Rhythm & Views

Ex-Girl

In Return to Mono Kero (the album's alternate title), Ex-Girl romps through the entire panorama of glorious '70s excesses. The opening track, "Waving Scientist," is a Pet Sounds-worthy a cappella harmony composition that messes with clear tone and hairsbreadth dissonance, and includes passages bordering on operatic parody. (Consider Mannheim Steamroller with strategic interventions by Led Zeppelin and The Muffs.)

Eight tracks later, following a shrewdly sequenced melange of poppy punk processed through electronic tricks and outer-space effects, comes the full metal meltdown of "Sasuke." You can almost feel a packed and frenzied arena, complete with seething mosh pit, wall-to-wall light show, blinding fireworks and general mayhem.

"Sasuke" is an enormous-sounding track, climaxing a generally huge record with no production expense spared. Ex-Girl is all about production, and this record captures the headiness of its live performance, a spectacle of neon, day-glo, sparkle, theatrics and deafening noise. And the outfits! This is show biz like it oughta be.

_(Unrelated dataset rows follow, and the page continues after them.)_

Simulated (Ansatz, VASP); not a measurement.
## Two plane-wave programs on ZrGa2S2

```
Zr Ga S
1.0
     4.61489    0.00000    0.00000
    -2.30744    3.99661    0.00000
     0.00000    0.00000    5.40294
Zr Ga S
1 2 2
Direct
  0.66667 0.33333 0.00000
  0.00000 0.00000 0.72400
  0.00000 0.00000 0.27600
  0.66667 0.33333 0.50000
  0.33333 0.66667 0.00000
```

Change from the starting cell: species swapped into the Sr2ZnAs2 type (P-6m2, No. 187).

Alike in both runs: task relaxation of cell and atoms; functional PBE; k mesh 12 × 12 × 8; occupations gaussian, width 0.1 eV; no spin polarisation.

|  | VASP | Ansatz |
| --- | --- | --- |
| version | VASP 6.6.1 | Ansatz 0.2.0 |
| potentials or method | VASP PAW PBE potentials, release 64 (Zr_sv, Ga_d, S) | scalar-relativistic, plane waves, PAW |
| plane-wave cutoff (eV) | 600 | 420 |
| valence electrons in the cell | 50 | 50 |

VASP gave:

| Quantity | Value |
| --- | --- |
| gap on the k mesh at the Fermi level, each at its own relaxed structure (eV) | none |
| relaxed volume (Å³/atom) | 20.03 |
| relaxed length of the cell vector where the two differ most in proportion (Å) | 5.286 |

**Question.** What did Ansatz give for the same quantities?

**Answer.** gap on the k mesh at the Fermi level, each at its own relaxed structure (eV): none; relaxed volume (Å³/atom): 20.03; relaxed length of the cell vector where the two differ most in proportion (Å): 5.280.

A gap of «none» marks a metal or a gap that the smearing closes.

Colorful, cute and flirting with cartoon danger, frontwomen Kirilo, Chihiro and Fuzuki could almost be creations of an anime artist in their native Japan. They sing in English, but they still don't make much sense beyond "Let's get excrements of dog, marshmallow stuck to the sole of red shoe;" and "Radio, video, gonna get a suitcase." "Cucumber Surrender" contains their most cohesive lyrics, but it's all about vegetables.

The music itself is fundamentally punk, with a heart of pure glam and the very soul of hair metal. The charm of the women's tight harmonies, novel in the context, provides a leitmotif.